Fired: Amos Genish is out from TIM, despite weekend denials

Fired: Amos Genish is out from TIM, despite weekend denials

Amos Genish.jpg

TIM fired Amos Genish, its CEO of 14 months, this morning and is looking to appoint a replacement by the weekend

The decision clearly came as a surprise to TIM’s senior management, including Genish himself. At the weekend TIM was denying an Italian newspaper story that he would be fired at a board meeting on 6 December; he was fired on 13 November instead.

The company said first thing this morning: “TIM’s board of directors met today and deliberated by a majority vote to revoke with immediate effect all powers conferred to director Amos Genish, giving mandate to the chairman to resolve further obligations in relation to the existing working relationship with Genish.”

The chairman, Fulvio Conti, has temporarily taken over Genish’s responsibilities. The board will meet again on Sunday 18 November “to appoint a new CEO”, said this morning’s statement – which could be taken to imply that a successor is already lined up.

The TIM board added, apparently without irony, that it thanked “Amos Genish for the work done in the interest of the company and all its stakeholders in these fourteen months of intense activity”.

Genish, a former executive with Vivendi, TIM’s largest shareholder, was appointed to the role in September 2017. Earlier this year a group of activist shareholders led by US group Elliott Management unseated many of the directors nominated by Vivendi but the new board left Genish in place – until today.

This morning’s decision was clearly a surprise to TIM’s management. Only yesterday – having spent Sunday fending off rumours about the CEO’s imminent dismissal – the company put out a statement in which Genish praised the idea of collaboration with Open Fiber “to avoid unnecessary duplication of infrastructure investment”.

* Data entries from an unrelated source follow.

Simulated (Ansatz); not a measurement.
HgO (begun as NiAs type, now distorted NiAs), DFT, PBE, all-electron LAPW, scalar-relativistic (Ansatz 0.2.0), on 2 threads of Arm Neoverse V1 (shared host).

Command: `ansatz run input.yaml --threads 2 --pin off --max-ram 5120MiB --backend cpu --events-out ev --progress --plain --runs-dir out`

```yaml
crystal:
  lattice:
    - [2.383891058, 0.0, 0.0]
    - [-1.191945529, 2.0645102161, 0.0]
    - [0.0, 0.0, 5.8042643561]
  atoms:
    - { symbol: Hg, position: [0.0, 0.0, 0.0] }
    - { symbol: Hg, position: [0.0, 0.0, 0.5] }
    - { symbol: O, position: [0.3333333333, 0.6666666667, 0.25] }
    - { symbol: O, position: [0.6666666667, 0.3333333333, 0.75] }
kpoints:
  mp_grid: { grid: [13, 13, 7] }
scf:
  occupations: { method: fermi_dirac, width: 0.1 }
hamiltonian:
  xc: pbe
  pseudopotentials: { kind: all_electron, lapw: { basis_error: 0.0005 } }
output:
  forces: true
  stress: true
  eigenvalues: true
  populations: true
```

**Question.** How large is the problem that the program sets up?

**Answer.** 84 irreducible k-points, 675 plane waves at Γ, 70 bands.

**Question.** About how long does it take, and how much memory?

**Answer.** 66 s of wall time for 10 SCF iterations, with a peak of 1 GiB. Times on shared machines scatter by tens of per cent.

Genish also took the opportunity to oppose the Italian regulator’s developing policy for network separation. “We also continue to believe that TIM should be the controller of the [fibre] network like in any other country,” said Genish in the statement.

“Only by maintaining control can we guarantee the current levels of investment and employment, as well as the group’s future successful deployment of the 5G infrastructure, where controlling both mobile and fibre infrastructure is going to be critical for the project success. Deconsolidation of the network would put at risk not only the company’s future, but also the digital ambitions of the country.”